World War I and the spread of Phylloxera to its vineyards took Algerian wine off the table as an issue for French producers; Algerian production fell from 10 million hl pre-war to 5 million hl in 1922. But this was a temporary state of affairs as rapid adoption of the American-rootstock technique, significant expansion in vineyard area (175,00 ha to 400,000 ha from 1925 - 1935), and high wine prices in France (23 francs/hl in 1921 - 1925; 32 francs/hl, 1926 - 1930) saw production grow to 20 million ha in 1935. Production declined to 1922 levels in the middle of WWII but was back up to 18 million hl by 1953.

On Algeria's independence in 1962 it had 360,000 ha under vine; by 2005 that number had declined to 25,000ha. Production was 15 million hl at independence and 600,000 hl in 2009. Exports were 14.8 million hl at independence and 17,000 hl in 2008. To what forces were these precipitous declines attributable?

Production (blue) and export (rust) data for the Algerain wine
industry. Smoothing obscures inter-point volatility.
Selected data points from Meloni and Swinnen time series

Selected data points from Meloni and Swinnen time series.
Smoothing obscures inter-point volatility.


According to Meloni and Swinnen:
  • Export constraints after independence. France had agreed to purchase 39 million hl over 5 years but, encouraged by domestic producers, failed to meet its obligations under the treaty.
  • Poor management after the wine industry was nationalized
  • The inability to find substitute markets. A deal in 1969 to supply the Soviet market was abandoned due to profit pressures.
While the authors mentioned poor management as one of the main reasons for the failure of the industry, they do not provide any quantitative or qualitative data to back up that assertion. Further, they failed to mention a number of potentially critical elements of the decline.

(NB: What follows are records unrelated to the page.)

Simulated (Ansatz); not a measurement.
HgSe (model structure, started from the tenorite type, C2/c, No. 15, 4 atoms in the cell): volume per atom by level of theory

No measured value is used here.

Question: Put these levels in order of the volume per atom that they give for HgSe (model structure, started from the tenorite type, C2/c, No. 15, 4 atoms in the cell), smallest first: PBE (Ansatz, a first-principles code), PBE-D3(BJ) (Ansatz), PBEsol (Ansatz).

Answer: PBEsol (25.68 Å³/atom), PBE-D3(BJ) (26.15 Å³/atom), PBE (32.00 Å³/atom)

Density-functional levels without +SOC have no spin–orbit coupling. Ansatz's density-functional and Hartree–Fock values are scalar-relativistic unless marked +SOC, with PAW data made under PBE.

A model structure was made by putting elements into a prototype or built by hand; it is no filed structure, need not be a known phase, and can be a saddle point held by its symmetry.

First, these selfsame authors had attributed the rapid growth of the Algerian wine industry to the 50,000 families entering the country after the Phylloxera infestation in France, bringing critical winemaking and management skills to the country. Is it not likely then that the 900,000 European Algerians who left the country after independence might have taken some of those skills (remember 97% of the vineyards were owned by French settlers) with resultant short- and long-term negative implications for the industry? Mongabay.com asserts that the Algerian wine industry was "severely handicapped by the sudden loss of foreign managers and skilled labor." In addition, many of the Algerians who had worked closely with the French pre-independence either fled the country or were killed shortly after independence. Could some winemaking and managerial skills also have been lost in this manner?

Second, the authors stress the loss of the export market but Algeria lost its domestic market also when the 900,000 Algerian-Europeans went home. And that market would never be coming back.

So these guys were screwed: they had lost their only export market; they had lost their domestic market; and they had lost the critical winemaking and management skills of the foreigners and locals who had "fled" the country. Add to this the "government view that dependence on wine was probably inappropriate for a muslim state" (Mongabay.com) -- another rationale that the authors failed to mention -- and you end up where Algeria is today. According to the authors, "From a global perspective, the Algerian wine industry has 'effectively disappeared.'"

This study was, overall, very digestible. It was an "old school" study which eschewed econometrics and mathematical economics in favor of time series data and associated analysis. I had some issues with the paper though. First, it seemed as though the authors tried to cram three separate studies into one: (i) The rise and fall of the Algerian wine industry; (ii) the bi-directional flow of wine-related legislation as it relates to France and Algeria; and (iii) the role of French wine regulation in shaping the direction of European -- nay worldwide -- wine regulation. Second, the authors failed to at least advance some of the decline-and-fall narrative that I have provided; and (iii) a little bit of modeling (using regression analysis and dummy variables) would have helped us to understand the relative importance of the provided reasons for the decline and whether other heretofore unidentified factors also contributed.